Along with record breaking heat the past week or so, many of us have seen the year’s first thunderstorms. Storms have come a lot sooner than normal than previous years, especially, severe thunderstorms. We saw our first severe thunderstorm in the Chippewa Valley last Friday with another round of storms just this past Monday.
That round of storms on Monday was a line of storms that worked up from Iowa feeding on the warm and moist air across the Upper Midwest. There were a few severe thunderstorm warnings in the Coulee region. The main threat from the storms was some severe winds. The line of storms knocked down a power pole in Onalaska. Here’s a look at the storm reports from March 19th. You notice several wind damage reports in the Midwest, but look in Minnesota…a tornado report.

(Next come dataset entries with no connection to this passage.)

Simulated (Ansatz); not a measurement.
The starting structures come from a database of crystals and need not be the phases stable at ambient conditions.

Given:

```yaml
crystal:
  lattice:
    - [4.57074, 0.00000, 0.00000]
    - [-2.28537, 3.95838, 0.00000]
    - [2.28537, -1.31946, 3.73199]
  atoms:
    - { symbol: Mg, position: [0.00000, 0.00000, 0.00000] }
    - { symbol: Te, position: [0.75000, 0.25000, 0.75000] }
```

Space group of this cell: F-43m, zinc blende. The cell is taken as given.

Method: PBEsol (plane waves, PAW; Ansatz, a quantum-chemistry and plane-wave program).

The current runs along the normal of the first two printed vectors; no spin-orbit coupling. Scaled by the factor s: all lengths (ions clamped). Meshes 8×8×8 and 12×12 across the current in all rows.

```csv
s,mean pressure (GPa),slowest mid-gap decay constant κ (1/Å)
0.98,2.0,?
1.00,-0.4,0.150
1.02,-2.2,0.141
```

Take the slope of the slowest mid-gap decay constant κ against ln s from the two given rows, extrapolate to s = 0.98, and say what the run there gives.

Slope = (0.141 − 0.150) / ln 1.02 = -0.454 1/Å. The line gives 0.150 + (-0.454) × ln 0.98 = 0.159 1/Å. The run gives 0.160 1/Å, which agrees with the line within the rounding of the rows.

The line of storms on the 19th above was for the most part a typical spring-type line of thunderstorms, but one of the storms had enough rotation to drop a very weak tornado. That storm is circled in white. You can kind of see there may be some circulation based on the radar reflectivity. Notice how in that circle the reds and oranges kind of make an “L” shape, and it kind of notches. That usually can be a sign of some rotation in a line of storms. That rotation is confirmed by the velocity reflectivity below. This is a measure of the wind speeds within the storm and their direction. This is from the Twin Cities radar site which, which is north-northeast of where this tornado touched down in Le Sueur and Waseca counties. The greens are winds going towards the radar while the reds are the winds blowing away from the radar. Check out the yellow circled area. Notice how the two colors look as if they are trying to wrap around each other, and the colors are quite bright. This is the rotation within the storm that produced a tornado. On radar we call these couplets. This is a pretty text book case of couplet, and it produced a tornado, albeit, a weak one.
The tornado was a weak EF-0 twister with winds of around 80 mph. The tornado was on the ground for 7 miles. You can see the path below. It came very close to hitting the heart of the small town of Elysian, MN. The tornado touched down around 6:25pm and was only on the ground for 10 minutes.
Below are some damage photos taken by the National Weather Service. The damage is consistent with EF-0 damage. You can see the weaker farm structure on the south side of Lake Elysian was blown down pretty good, but notice the sturdier home only had some minor roof damage on the north side of Elysian, MN.
There wasn't just a tornado that caused damage along the path of this twister. On the east bank of Lake Francis as the map shows below, the damage was across a much wider area. Up to a mile wide. This was due to what's called a downburst. Downbursts are just a strong downdraft in the thunderstorm. They are formed from precipitation falling through an area of drier air up in the cloud. Some of the precipitation evaporates which cools the air being dragged down by the precipitation. Colder air is denser and falls faster. The downburst hits the ground and the air rolls. As the cold air rolls out it compresses causing the winds to increase dramatically. That's why the can be so dangerous. Normal downdrafts in a thunderstorm are just less severe and not as localized.
What's truly significant about this event is the fact how early in the year this EF-0 tornado touched down. This is the second earliest in recorded history a tornado has touched down in Minnesota...by one day. The earliest recorded tornado touchdown in Minnesota is on March 18th, 1986 in the town of Truman. 2012 continues it's strange ways.